Hacker News new | ask | show | jobs
by ppeetteerr 1998 days ago
Pagination of an immutable collection is one thing and can be parallelized. Pagination of a mutable collection (e.g. a database table), on the other hand, is risky since two requests might return intersecting data if new data was added between the requests being executed.

True result sets require relative page tokens and a synchronization mechanism if the software demands it.

1 comments

Intersecting data is fine provided there's a unique ID for each result that can be used to de-duplicate them.

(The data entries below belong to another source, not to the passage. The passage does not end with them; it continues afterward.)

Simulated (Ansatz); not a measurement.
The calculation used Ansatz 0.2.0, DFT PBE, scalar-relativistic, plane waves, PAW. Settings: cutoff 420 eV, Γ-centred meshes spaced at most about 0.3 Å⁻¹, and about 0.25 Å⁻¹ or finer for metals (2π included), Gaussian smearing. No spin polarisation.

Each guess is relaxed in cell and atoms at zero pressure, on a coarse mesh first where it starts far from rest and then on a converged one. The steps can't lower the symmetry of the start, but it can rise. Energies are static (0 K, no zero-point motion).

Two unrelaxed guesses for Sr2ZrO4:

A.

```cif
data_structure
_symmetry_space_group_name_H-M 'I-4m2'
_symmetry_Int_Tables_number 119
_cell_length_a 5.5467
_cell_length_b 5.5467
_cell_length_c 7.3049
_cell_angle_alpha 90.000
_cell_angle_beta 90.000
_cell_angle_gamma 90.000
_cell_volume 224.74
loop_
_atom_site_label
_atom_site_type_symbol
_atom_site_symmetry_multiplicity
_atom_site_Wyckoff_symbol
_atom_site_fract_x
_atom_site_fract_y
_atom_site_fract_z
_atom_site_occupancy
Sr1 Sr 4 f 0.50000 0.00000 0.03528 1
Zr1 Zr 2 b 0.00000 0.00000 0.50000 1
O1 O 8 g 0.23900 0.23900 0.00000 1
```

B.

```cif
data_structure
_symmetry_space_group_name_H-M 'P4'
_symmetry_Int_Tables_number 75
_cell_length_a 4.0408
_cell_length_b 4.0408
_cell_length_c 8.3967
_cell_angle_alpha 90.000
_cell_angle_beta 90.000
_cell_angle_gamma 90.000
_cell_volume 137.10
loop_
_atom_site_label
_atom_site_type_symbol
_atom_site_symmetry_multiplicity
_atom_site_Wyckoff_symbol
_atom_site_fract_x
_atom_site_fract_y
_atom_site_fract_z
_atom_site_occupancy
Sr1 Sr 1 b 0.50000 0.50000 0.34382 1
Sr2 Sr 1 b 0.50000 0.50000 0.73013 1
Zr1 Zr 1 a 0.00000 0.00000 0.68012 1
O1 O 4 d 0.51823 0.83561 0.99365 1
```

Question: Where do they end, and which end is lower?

Ideally I'd want a system that guarantees at-least-once delivery of every item. I can handle duplicates just fine, what I want to avoid is an item being missed out entirely due to the way I break up the data.

It's more than just de-duplicating, tho. Imagine you query a dataset and get something like a page count and a chunk size. That page count cannot be trusted if the dataset is mutable. If an item is inserted at the beginning of the set, you're going to miss the last item.

Pagination is hard

For dynamic usecase, DynamoDB has implemented pagination with something called lastEvaluatedKey - https://docs.aws.amazon.com/amazondynamodb/latest/developerg...

This is different from LIMIT in RDBMS

Wouldn’t this pattern solve the complexity you are talking about?

That's one way, for sure. You can do this with IDs, dates, etc.